The Anglo-Dutch titan has already said it will devote 10% of yearly spending to ‘new energies’ by 2025.
Shell announced on Tuesday plans to complete the purchase of Eolfi in December after it receives regulatory and ministerial approvals though the value of the deal was not disclosed.
France-based Eolfi develops onshore and offshore renewable energy projects and is running a pilot project to install three floating wind turbines balanced on semi-submersible floats off the coast of Brittany, where the water is too deep for turbines with fixed foundations.

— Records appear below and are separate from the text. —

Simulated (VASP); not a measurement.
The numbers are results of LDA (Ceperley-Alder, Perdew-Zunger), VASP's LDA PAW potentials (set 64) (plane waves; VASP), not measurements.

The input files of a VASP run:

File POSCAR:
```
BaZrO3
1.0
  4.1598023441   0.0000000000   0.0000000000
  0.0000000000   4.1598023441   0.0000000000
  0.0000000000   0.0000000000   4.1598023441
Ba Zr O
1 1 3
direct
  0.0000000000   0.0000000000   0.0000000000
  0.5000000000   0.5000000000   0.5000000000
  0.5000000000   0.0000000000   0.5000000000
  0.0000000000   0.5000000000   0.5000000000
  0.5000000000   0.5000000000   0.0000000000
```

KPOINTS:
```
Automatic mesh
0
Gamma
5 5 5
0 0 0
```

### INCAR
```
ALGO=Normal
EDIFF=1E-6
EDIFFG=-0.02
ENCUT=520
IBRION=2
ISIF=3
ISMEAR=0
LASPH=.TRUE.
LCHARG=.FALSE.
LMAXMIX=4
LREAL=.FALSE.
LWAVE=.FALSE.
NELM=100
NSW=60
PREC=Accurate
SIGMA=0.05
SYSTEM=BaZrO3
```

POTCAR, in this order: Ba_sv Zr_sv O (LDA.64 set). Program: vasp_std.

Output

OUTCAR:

Shell, which supplies around 3% of the world’s energy, set out plans in 2018 to spend US$1bn-$2bn annually over the next two years on new energies including renewables, but with the rest of its US$25bn budget invested in oil and gas, fossil fuels are still the backbone of the business.
Dorine Bosman, Shell’s vice president of offshore wind said that the union of “Eolfi’s expertise and portfolio with Shell’s resources and ability to scale-up will help make electricity a significant business for Shell”.
When the deal is done, Eolfi will be a wholly-owned subsidiary of Shell and will be fully integrated.
Eolfi’s founder Alain Delsupexhe added: “Joining forces with Shell will enable us to continue our mission of producing renewable and competitive electricity.”
Shares in Shell rose 1% to 2,325p in afternoon trading on Tuesday.